The inflation-instability loop:
For ordinary citizens, the crisis is most acutely felt through punishing inflation, which has consistently hovered above 30 per cent. The resulting cost-of-living crisis has eroded the Prosperity Party's support base, particularly among the urban poor and the fixed-income middle class. In rural areas, soaring fertiliser prices and market disruptions caused by insecurity have devastated the agrarian economy. Fiscal strain on regional governments has forced austerity measures, weakening social protections and fuelling urban protests.
This economic deterioration has generated a vicious cycle. Lacking the fiscal space to "buy peace" through patronage or development spending, the government has increasingly relied on coercion. Coercive responses, in turn, fuel insurgency and further disrupt economic activity. By 2026, the state may find itself too financially constrained to campaign effectively and too politically unpopular to win a genuinely competitive election, increasing the incentive to manipulate the electoral process. Economic distress thus narrows political options and heightens the risk of conflict-driven, inflationary decision-making.
At the domestic level, the absence of a credible national dialogue has produced a profound legitimacy deficit. Without an elite bargain to reset the rules of political competition, electoral outcomes are likely to be rejected by significant segments of the political class and the wider population before the first ballot is cast. This legitimacy vacuum is compounded by the fragmentation of Ethiopia's security architecture. The state no longer possesses a reliable monopoly over coercion, undermining its ability to secure polling stations, protect candidates and voters, or enforce electoral outcomes in contested regions. In this context, elections risk becoming symbolic exercises detached from enforceable authority.

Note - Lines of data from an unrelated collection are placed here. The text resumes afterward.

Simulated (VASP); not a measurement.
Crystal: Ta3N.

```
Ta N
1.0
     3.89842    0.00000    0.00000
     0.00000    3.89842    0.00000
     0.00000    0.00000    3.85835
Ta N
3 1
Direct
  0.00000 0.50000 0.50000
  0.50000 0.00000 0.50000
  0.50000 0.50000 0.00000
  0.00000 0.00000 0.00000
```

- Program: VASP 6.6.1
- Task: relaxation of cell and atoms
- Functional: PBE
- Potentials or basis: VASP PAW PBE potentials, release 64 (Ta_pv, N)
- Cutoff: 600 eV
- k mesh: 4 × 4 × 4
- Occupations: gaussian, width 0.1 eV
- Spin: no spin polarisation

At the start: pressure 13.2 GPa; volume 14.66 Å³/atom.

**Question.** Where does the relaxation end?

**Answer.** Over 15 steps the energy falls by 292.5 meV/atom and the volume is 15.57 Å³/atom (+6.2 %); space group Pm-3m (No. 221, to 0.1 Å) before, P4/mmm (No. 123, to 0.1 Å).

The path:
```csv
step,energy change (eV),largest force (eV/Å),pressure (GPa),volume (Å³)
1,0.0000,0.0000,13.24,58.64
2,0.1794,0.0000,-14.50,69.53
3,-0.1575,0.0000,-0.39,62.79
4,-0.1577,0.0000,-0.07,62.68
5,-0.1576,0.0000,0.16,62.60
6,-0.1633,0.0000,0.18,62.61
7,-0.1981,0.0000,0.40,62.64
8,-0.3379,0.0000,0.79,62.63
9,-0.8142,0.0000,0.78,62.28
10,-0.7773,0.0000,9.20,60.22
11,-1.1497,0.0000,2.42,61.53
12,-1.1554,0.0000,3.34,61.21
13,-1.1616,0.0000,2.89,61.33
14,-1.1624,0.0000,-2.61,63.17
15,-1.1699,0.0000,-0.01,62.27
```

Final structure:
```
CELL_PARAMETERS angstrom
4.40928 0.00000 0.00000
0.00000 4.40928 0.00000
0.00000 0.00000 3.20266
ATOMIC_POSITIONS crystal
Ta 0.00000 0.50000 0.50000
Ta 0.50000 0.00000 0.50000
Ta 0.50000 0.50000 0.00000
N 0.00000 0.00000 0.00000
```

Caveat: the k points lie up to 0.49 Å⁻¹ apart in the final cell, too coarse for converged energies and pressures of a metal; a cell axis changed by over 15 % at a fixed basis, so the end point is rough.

These internal vulnerabilities are further amplified by Ethiopia's external environment. The government's pursuit of sea access through the Red Sea gambit has internationalised domestic instability, introducing new incentives for regional actors to intervene. Heightened tensions with Somalia, Egypt, and Eritrea create fertile ground for proxy competition, particularly during an election period when the central government's leverage is weakest. Rather than insulating the electoral process, regional geopolitics risk bleeding directly into domestic political contests.
Economic distress provides the final accelerant. Ethiopia's sovereign debt crisis and prolonged inflation have eroded living standards, depleted state resources, and narrowed the government's policy options. Lacking the fiscal capacity to cushion social discontent or co-opt political rivals, the state has increasingly relied on coercive tools to maintain control. This, in turn, feeds grievance-based mobilisation by insurgent groups such as Fano and the Oromo Liberation Army, creating a feedback loop between economic hardship, political exclusion, and violence.
The cumulative effect of these dynamics is that the 2026 elections are likely to function as a trigger event. In an atmosphere of zero-sum competition, disputes over voter registration, campaigning rights, or electoral results could rapidly escalate from localised clashes into nationwide confrontation. Unlike the war in Tigray-which, despite its scale, remained geographically bounded-a post-election crisis could assume an "all-against-all" character, involving inter-ethnic violence in mixed regions, fractures within the security forces, and the erosion of central authority.
The implications extend well beyond Ethiopia's borders. As the demographic and geographic core of the Horn of Africa, Ethiopia's stability constitutes a regional public good. A collapse of the political transition would likely trigger a refugee crisis dwarfing recent displacement flows, placing acute pressure on neighbouring states such as Kenya, Sudan, and South
Sudan-several of which are already grappling with internal conflict. A weakened Ethiopian state would also create a security vacuum in the Red Sea hinterland, a corridor of critical importance to global trade and energy flows, potentially enabling transnational jihadist groups, including AI-Shabaab, to expand their operational reach.
Moreover, the politicisation of port access risks embedding a long-term structural conflict between Ethiopia and its littoral neighbours. Rather than fostering regional integration, competition over access to the Red Sea may entrench the Horn of Africa as a zone of persistent rivalry and militarisation. In this broader context, Ethiopia's 2026 elections are not merely a domestic political event, but a pivotal moment with profound implications for regional stability and international security.
Preventing this outcome requires a fundamental shift in approach by both domestic elites and international partners. The current trajectory towards a "business-as-usual" election must be reassessed. The following recommendations are designed to be realistic and context-sensitive.
Ethiopia is racing against time. The 2026 elections are currently positioned not as a solution to the country's woes, but as an accelerant. The convergence of elite distrust, the proliferation of armed actors, economic bankruptcy, and regional isolation suggests that the conditions for a credible vote do not exist. If the current trajectory holds, 2026 will mark the moment where the Ethiopian state, under the weight of accumulating crises, faces the real risk of systemic failure. The window to alter this course is closing, requiring a move away from performative politics toward genuine, difficult compromise.